UAE banks aim to repay $19bn crisis capital

Banks hope to pay debt accrued during global financial crisis using new bonds
UAE dirhams
By Neil King
Wed 06 Feb 2013 12:51 PM

Banks in the UAE will try to repay capital to the tune of AED70bn (US$19.1bn) this year, placed with them at the height of the global financial crisis.

The country’s Ministry of Finance put the money into the banks to steady their balance sheets after the collapse of Lehman Brothers in September 2008.

This support was converted into seven-year capital-boosting bonds in 2009, but some banks are now turning to the bond market again as the current market prices offer a more favourable interest rate.

As an example, Reuters reports that National Bank of Abu Dhabi, the UAE’s largest lender by market value, has a US$750m bond maturing in March 2017 that was trading on Tuesday at a yield of 2.36 percent – less than half the price it will pay this year on the US$817m of government bonds it still has outstanding.
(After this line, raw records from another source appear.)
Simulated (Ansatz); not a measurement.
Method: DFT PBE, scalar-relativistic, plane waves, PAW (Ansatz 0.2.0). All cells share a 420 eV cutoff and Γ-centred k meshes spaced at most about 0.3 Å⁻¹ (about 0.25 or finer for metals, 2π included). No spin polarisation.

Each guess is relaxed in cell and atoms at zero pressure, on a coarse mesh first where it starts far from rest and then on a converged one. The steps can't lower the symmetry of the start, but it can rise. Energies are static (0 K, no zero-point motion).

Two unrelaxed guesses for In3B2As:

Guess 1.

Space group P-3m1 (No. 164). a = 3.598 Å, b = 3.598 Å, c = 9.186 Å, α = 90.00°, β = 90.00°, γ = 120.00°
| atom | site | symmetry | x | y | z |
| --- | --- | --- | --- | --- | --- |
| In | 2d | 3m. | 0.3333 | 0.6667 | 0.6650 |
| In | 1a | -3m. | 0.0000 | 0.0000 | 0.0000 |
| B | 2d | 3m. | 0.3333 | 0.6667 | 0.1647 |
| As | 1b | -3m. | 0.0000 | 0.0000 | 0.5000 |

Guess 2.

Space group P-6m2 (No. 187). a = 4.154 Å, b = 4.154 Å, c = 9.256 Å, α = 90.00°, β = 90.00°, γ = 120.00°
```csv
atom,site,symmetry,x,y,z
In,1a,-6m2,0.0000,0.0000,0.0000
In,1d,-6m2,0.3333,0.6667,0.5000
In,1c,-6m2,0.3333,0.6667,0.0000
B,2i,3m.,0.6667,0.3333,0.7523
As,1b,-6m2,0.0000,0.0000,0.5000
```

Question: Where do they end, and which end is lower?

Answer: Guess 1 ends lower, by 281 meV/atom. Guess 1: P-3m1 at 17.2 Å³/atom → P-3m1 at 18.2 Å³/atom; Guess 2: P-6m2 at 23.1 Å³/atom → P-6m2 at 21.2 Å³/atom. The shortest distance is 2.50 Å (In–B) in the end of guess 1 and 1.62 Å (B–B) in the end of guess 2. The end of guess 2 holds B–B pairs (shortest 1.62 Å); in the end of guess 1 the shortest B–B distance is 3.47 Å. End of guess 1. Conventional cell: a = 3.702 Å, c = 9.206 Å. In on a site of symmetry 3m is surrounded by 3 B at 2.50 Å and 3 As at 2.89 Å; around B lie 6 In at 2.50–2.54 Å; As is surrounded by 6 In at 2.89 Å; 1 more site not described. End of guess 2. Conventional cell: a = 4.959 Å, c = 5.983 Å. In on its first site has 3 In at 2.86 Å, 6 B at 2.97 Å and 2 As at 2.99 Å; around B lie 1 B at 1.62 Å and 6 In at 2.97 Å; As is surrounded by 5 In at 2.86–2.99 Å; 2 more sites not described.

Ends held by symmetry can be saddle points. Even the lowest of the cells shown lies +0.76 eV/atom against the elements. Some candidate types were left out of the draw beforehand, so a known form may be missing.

As the banks will pay five percent on the government bonds this year, and 5.25 percent in the final three years to maturity, on top of the 4.5 percent in 2012 and 4 percent in 2010 and 2011, many banks are planning to use the market’s current low interest rate environment to replace their more expensive obligations.

Timucin Engin, associate director for financial services ratings at Standard & Poor’s, said: “If you look at how much banks are paying on the bonds compared to where their senior debt is trading, it is a significant difference.”